In one embodiment, processing logic generates a signature for a region without using all data of the one region. For example, in one embodiment, the signature for one region is created without using the least significant bits.
Next, processing logic compares the signature for each region of the current frame of the image data to a signature of a corresponding region of one or more previous frames (processing block 202). In one embodiment, processing logic compares the signatures of only a subset of all regions in the frame. In one embodiment, the regions include a region of the left eye frame and a region of a right eye frame, and a signature for the region on the left eye frame is compared with a corresponding region of a previous left eye frame and a signature for the region of the right eye frame is compared with a signature of the corresponding region of a previous right eye frame, in order to determine if a change has occurred. In one embodiment, the regions includes interlaced regions with odd and even regions of the current frame, and processing logic compares a signature for an odd region with a signature of a corresponding odd region in a previous frame and compares a signature for an even region with a signature of a corresponding even region of a previous frame, in order to determine if a change has occurred between the current frame and image data of a previous frame or frames. In one embodiment, pixel data of one region is split into coarse data and fine data, and processing logic compares signatures: a signature associated with the coarse data of a region in a current frame and a signature associated with the fine data of the a region in the current frame with signatures associated with coarse and fine data of a corresponding region of a previous frame to determine whether to prevent transmission of the one region to the data sink.

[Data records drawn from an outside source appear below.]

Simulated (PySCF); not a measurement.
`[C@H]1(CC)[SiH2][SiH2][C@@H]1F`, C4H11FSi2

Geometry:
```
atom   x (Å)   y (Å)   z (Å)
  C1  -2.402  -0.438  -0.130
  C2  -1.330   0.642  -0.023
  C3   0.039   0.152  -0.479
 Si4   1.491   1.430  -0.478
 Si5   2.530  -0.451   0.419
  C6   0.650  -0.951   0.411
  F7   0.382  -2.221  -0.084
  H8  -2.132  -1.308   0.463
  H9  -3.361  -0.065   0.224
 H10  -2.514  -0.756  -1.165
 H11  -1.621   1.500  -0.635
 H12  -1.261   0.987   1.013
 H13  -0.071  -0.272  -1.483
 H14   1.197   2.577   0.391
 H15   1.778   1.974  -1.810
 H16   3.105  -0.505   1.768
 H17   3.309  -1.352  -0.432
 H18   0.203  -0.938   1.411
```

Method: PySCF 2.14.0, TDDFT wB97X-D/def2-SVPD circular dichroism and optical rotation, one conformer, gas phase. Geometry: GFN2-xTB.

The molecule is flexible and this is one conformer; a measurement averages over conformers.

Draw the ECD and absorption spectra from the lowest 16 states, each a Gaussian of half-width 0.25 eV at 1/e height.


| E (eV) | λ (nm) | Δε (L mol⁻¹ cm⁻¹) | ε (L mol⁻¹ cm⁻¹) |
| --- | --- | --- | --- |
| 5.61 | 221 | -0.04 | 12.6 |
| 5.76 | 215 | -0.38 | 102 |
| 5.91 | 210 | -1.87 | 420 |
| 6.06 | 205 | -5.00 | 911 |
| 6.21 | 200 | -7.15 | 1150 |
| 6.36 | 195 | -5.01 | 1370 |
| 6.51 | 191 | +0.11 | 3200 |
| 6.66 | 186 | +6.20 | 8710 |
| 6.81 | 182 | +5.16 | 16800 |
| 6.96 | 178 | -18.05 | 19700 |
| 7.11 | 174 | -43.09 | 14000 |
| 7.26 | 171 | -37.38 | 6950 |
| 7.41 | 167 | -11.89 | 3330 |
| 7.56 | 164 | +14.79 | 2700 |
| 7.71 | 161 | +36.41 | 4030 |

Processing logic sends a region of the image data to the data sink if its signature does not match the signature of its corresponding region of a previous frame (processing block 203) and prevents transmission of that region if its signature matches the signature of its corresponding region of a previous frame (processing block 204). In one embodiment, preventing transmission of each region only occurs if an acknowledgment had been received from the data sink that the data sink had received a corresponding region of a previous frame.
In one embodiment, preventing transmission of a region is not performed when a location of the region has been designated prior to signature comparison to have its image data sent to the data sink. In such a case, the image data for that region is transmitted to the data sink. This may be used to ensure that the data sink receives data for each region on a periodic basis as a way to avoid repeatedly propagating the use of incorrect data at the data sink.
In one embodiment, the process further comprises processing logic sending information to the data sink indicative of which of the regions has changed and/or hasn't changed (processing block 205). In one embodiment, the process further comprises processing logic sending information indicative of which region or regions are not transmitted to the data sink (processing block 206). In one embodiment, the information indicative of a region not transmitted to the data sink is derived from the gap in the region serial numbers transmitted to the data sink. In another embodiment, the information indicative of a region not transmitted to the data sink comprises a per-region marker.
In one embodiment, the process further comprises processing logic sending substitute data in place of a region if its signature matches the signature of its corresponding region of the previous frame (processing block 207). In one embodiment, the substitute data comprises all black pixel data, all white pixel data, all grey pixel data, or other data that is able to take the place of the omitted or suppressed region yet is capable of being compressed better than the original image data in the region. This may be useful in situations in which some data must be transmitted for the region due to the transfer protocol that is being employed. Thus, if data has to be transferred to represent the region, it is preferred that the data be highly compressible. In one embodiment, the substitute data is less data than original data. In one embodiment, the substitute data is partial pixel data of the region such that the size of the frame buffer on the data sink side could be reduced.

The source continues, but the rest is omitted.